PARIS - Paris authorities have removed thousands of homeless people from the streets ahead of the Olympic Games in what campaigners have called a “clean-up” drive of those “considered undesirable”.

Authorities have been removing people since April last year for the upcoming games, a report by the collective Le Revers de la Médaille, which represents 90 associations, said.

The collective said that more than 12,545 people have been moved in 13 months and dismantling of tent camps have also increased in that period. Homeless people who are being moved include immigrants, women, and children who were already in vulnerable situations, the group said.

Paris is hosting the Summer Olympics from 26 July to 11 August and the city is getting a facelift to accommodate more than 10,500 athletes competing in 329 events from around the world. It will be followed by Paralympics from 28 August to 8 September.

"We hoped that this edition would be different from previous ones and we made suggestions over a long period in this regard," the report said. "Today... we can state that Paris 2024 will be no different from previous editions and will truly accelerate the exclusion of the most vulnerable."

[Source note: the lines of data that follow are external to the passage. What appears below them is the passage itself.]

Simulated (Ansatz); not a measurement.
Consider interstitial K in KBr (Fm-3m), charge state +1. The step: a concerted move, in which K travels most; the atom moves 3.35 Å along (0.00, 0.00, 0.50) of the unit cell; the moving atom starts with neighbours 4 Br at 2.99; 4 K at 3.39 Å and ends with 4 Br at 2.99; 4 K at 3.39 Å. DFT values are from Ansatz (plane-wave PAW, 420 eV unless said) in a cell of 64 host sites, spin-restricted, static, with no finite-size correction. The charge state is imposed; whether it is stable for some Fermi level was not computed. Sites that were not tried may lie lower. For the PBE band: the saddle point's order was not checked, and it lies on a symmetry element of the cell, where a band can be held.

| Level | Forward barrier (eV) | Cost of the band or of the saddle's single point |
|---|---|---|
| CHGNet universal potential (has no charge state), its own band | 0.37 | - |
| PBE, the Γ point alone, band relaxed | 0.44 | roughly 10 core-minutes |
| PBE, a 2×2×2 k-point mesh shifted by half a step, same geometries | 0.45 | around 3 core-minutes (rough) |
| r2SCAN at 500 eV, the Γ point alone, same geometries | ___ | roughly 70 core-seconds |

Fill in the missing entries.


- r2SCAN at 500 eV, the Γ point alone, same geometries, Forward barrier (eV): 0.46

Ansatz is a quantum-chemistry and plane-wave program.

Paul Alauzy, of health monitoring charity Médecins du Monde, described it as “social cleansing” of the most vulnerable people in efforts to “appear in the most flattering light possible” for the Olympics.

He said the homeless people were being bussed to temporary regional centres that were set up last year as a short-term fix for the issue.

“They are hiding the misery under the rug,” he said. “If this really was a dignified solution to the problem, people would be fighting to get on the buses. They’re not. We are in the process of making life impossible for these people and those who support them.”

The collective said that the public policies that have been targeting the vulnerable have been in place for years but it has been accelerated by the games.

“This clean-up is based on a double approach of dispersal to avoid the creation of informal settlements that would be too visible, and the removal from the Paris conurbation of those people who are in a very precarious situation and who may occupy public space on a daily basis,” Mr Alauzy said.

Areas used by sex workers in northern Paris and in the eastern Vincennes wood had seen “increased police pressure” leading to identity checks, detentions and expulsion orders for dozens of people, the report stated.

Paris mayor Anne Hidalgo said the city hall had been asking the government for years to come up with a plan to house an estimated 3,600 people living on the streets of Paris.

“I am angry about this being pushed on to the city [authority] because it’s not our role or responsibility and we already play more than our part in finding urgent accommodation for vulnerable people. Every week we are putting families into homes,” Ms Hidalgo said.

Responding to the report, the social affairs ministry said it "took the concerns seriously" and had “regularly consulted" the city’s charities.

The Paris 2024 organising committee has said it is not responsible for the social policies of the government.